China and the next Great Wall

By Adam Bulakowski

Summary:

Valuable IP will define an upcoming chapter in China’s growth story.

China recognizes that innovation is an imperative for its long-term economic growth. Less discussed amongst the country’s initiatives to promote innovation is the fact that China’s national system for protecting IP rights continues to strengthen. The rapid evolution of China’s IP system requires emergent IP strategies from all domestic and foreign firms.

A Macroeconomic View:

Over the past three decades, China’s tremendous output gains, in terms of GDP growth, have been fueled primarily by capital accumulation and investment. China’s production frontier has also been pushed outward by its large supply of labor. A third source of growth stems from productivity increases associated with technology adoption, learning, and more efficient capital and labor allocation.

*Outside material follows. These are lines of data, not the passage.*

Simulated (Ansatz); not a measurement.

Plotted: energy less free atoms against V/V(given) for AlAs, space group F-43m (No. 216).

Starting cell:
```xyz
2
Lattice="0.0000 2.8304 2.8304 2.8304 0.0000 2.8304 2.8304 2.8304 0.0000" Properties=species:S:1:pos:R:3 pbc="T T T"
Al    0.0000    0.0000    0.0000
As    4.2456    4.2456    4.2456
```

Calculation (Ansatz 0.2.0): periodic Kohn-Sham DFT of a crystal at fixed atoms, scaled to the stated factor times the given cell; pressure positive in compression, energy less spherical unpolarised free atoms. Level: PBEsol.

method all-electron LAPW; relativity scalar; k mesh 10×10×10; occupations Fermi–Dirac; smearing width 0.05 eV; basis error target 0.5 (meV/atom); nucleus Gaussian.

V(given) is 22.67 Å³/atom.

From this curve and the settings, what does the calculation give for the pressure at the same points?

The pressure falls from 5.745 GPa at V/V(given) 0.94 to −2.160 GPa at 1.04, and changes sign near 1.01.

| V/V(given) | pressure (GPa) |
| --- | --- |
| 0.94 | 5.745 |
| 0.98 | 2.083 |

Of course, these gains are not infinite. The country aims to shift its economy toward consumption and away from the presently high percentage of investment-to-GDP. The massive labor supply is limited by aging, curtailed by the previous one-child policy, and necessarily subjected to increasing wages. The productivity gains from borrowed foreign technology slow with widespread diffusion.

Most of this analysis of China has been well-publicized. The four Asian tiger economies, South Korea, Taiwan, Singapore, and Hong Kong, can recite several chapters from the same book of rapid, then decelerating growth due to diminishing returns on capital, labor, and technology catch-up. In the illustrative figure below, Path B shows the asymptotic trajectory resulting from these phenomena.

Sustained growth relies on consistent pressure on the production frontier via productivity gains from core, internal innovation. In the figure below, Path A illustrates a higher growth trajectory. The impact of successful internal innovation will far outweigh any short term stimulus measures, such as easing of monetary policy by China’s central bank, the People’s Bank of China [1].

Innovation can be spurred in several ways, including:

  • Government policies. In statements and in action, China is encouraging entrepreneurship and reducing competitive barriers [2].
  • China’s increasingly college-educated workforce. According to the Ministry of Education, China has more than 2,000 higher-education institutions and 8 million annual graduates [3]. By 2020, the NY Times estimates a college educated workforce of 195 million [4].
  • R&D focus. The OECD reports China’s R&D intensity continues its rise, now above 2% of GDP [5].

A strong IP protection system is less frequently discussed but a major driver of innovation. Strong IP rights enable the innovation process, from invention to development to commercialization. For example, IP rights provide incentive for inventors to create, give investors a platform to finance, and encourage multinationals to partner and market.

While a patent promises essential IP rights, patenting volume alone is not correlated with the core innovation that China seeks. High quality IP is required to accrue these benefits. Such quality and value results from a strict, efficient, enforceable, and well-regarded system [6]. Patents [7] are managed by the State Intellectual Property Office of the People’s Republic of China (SIPO), which is undoubtedly drawing on the ongoing reform and learning in the US system [8]. Ultimately, innovation within China will be derived from the combination of commercially-aligned R&D with valuable IP.

Implications:

China must innovate to achieve future productivity gains that will sustain its economic growth. The delta between Path A and Path B will eventually be measured in $ trillions. Given the connection between innovation and IP, it’s not surprising to see major shifts in the country’s approach to IP protection, from the increasing size and speed of patent infringement awards to SIPO’s action plan for IP-intensive industries.

The evolving environment affects any firm with China in its supply chain. This includes any firm with manufacturing or R&D operations there. Of course, it also includes those selling in China today and particularly in the future. Without a flexible and emergent IP strategy, these firms risk a severe competitive disadvantage.

Figure: Diverging paths of economic growth. Source for 1990-2014: World Bank [9]

China_GDP_Growth_IP_Patents


1 http://www.bloomberg.com/news/articles/2015-05-10/china-cuts-interest-rates-in-stepped-up-effort-to-stem-slowdown
2 http://www.china.org.cn/china/NPC_CPPCC_2015/2015-03/11/content_35025298.htm
3 http://www.moe.edu.cn/publicfiles/business/htmlfiles/moe/moe_2792/index.html
4 http://www.nytimes.com/2013/01/17/business/chinas-ambitious-goal-for-boom-in-college-graduates.html?_r=1
5 http://www.oecd.org/sti/inno/Note_MSTI2013_2.pdf
6 http://www.uspto.gov/patent/initiatives/enhanced-patent-quality-initiative
7 http://www.ipcg.com/?file=Strategies_for_Filing_Patents_in_China
8 http://www.uspto.gov/about-us/news-updates/uspto-and-state-intellectual-property-office-china-launch-direct-electronic
9 http://databank.worldbank.org/data/home.aspx

[This post originally appeared at IP Capital Group.]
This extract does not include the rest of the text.